Minster Stoves & Heating
Wood Burning Stove Information Guide

Wood-Burning & Solid Fuel Stove Information Guide

Minster Stoves & Heating offers competitively priced multi-fuel and wood burning stove installation in Herefordshire, Worcestershire, Shropshire & the surrounding areas.  Read our Wood Burning Stove Information Guide to find out more about the benefits of wood-burning stoves.

Wood burning stoves make an attractive living room focal point, as well as potentially providing a cheaper and greener source of heat for your home.

Wood burning stoves are only suitable for burning wood, whereas multi-fuel stoves are designed to burn wood, coal, smokeless fuel, and peat. Multi-fuel stoves are fitted with a grate and ash pan.

Wood burners & multi-fuel stoves are usually a standalone centrepiece to keep one or more room’s cosy, however, certain models can be connected to a back boiler to provide central heating and hot water.

Choosing a wood-burning stove

During our free, Free No Obligation home visit we will discuss all options with you and advise you regarding the most suitable stove & type of fuel for your needs and budget.

For a rough guide to the costs of having a multi-fuel stove installed please see our wood and multi-fuel stove installation costs page.

To view a selection of leading manufacturer’s stoves, visit our wood-burning stove brochure page.

For further stove information, read our Wood Burning Stove FAQ.
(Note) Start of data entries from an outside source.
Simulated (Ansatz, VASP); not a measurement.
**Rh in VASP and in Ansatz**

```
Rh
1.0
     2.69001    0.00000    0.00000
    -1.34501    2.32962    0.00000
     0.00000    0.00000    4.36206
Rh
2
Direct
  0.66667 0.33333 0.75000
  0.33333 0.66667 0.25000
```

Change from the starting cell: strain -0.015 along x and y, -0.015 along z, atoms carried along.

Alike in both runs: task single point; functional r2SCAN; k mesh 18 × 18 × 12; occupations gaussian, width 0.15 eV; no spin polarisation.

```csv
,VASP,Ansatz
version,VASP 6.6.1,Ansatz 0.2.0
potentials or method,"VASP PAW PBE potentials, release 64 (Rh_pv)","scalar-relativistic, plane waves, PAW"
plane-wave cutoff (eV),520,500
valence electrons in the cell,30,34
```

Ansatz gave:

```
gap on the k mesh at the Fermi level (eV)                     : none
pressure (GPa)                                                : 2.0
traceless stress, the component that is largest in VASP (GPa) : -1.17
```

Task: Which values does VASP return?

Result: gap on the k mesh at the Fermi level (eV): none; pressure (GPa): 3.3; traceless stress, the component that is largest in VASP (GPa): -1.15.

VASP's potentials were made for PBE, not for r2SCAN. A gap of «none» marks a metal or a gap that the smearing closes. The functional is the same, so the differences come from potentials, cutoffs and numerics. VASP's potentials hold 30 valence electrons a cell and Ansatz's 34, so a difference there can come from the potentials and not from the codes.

Save money on your heating bills

When you’re thinking about installing a wood-burning stove, finance is usually a big factor. A wood-burning stove makes an attractive focal feature to a room, it can also give you the opportunity to turn off the central heating and make a significant saving on your heating bills. However, those savings can’t be achieved without an initial investment in your stove and the cost of installation.

With more rises in gas, electricity and oil prices, people are looking at ways to cut their bills. Every home’s different but it’s estimated a wood-burner can save up to 30% on fuel bills each year! Many stoves provide sufficient heat that when the door to the room they are installed in is left ajar, heat is able to permeate throughout the entire house, enabling the central heating to be turned off or down to a very low temperature.

How ‘green’ is a wood-burning stove?

Wood is a carbon-neutral fuel because the carbon released as it burns has already effectively been offset by the carbon absorbed during the lifespan of the tree – leading to a net-zero carbon footprint.

This makes using a wood-burning stove to heat a room more eco-friendly than burning non-renewable fossil fuel, such as coal or gas. An even greener approach would be buying fuel from a sustainable source or salvaging fallen wood for yourself.

What is the difference between a wood burner and a multi-fuel stove?

A wood burner is designed to burn ONLY seasoned wood, a multi-fuel stove will burn seasoned wood, coal, smokeless fuel or peat and will have a riddling grate and ash pan.

Wood burning stoves have a different grate enabling a combustion cycle that better suits the burning of wood increasing the stove’s efficiency. When burning wood the airflow should run over the top of the logs, with the logs sitting in a bed of ash.

Wood burners and multi-fuel stoves may also have different air controls as wood and solid fuel burn in completely different ways. Wood primarily requires an air intake from the top (usually provided in the form of an air wash to keep the glass nice and clean and on some stoves, tertiary or additional secondary air to burn off the volatiles and smoke particulates). Solid fuel requires air from the bottom of the stove (primary) air as it tends to burn from its heart.

Kilowatt Capacity

The kilowatt output of the stove should be closely matched to the kilowatt requirement of the room. For example, a standard room of 15ft long by 14 ft wide by 7ft high only needs a stove with an output of 3 kilowatts.

Installing an oversized stove will result in possible low firebox temperatures which in turn will lead to condensates and deposits forming in the flue system.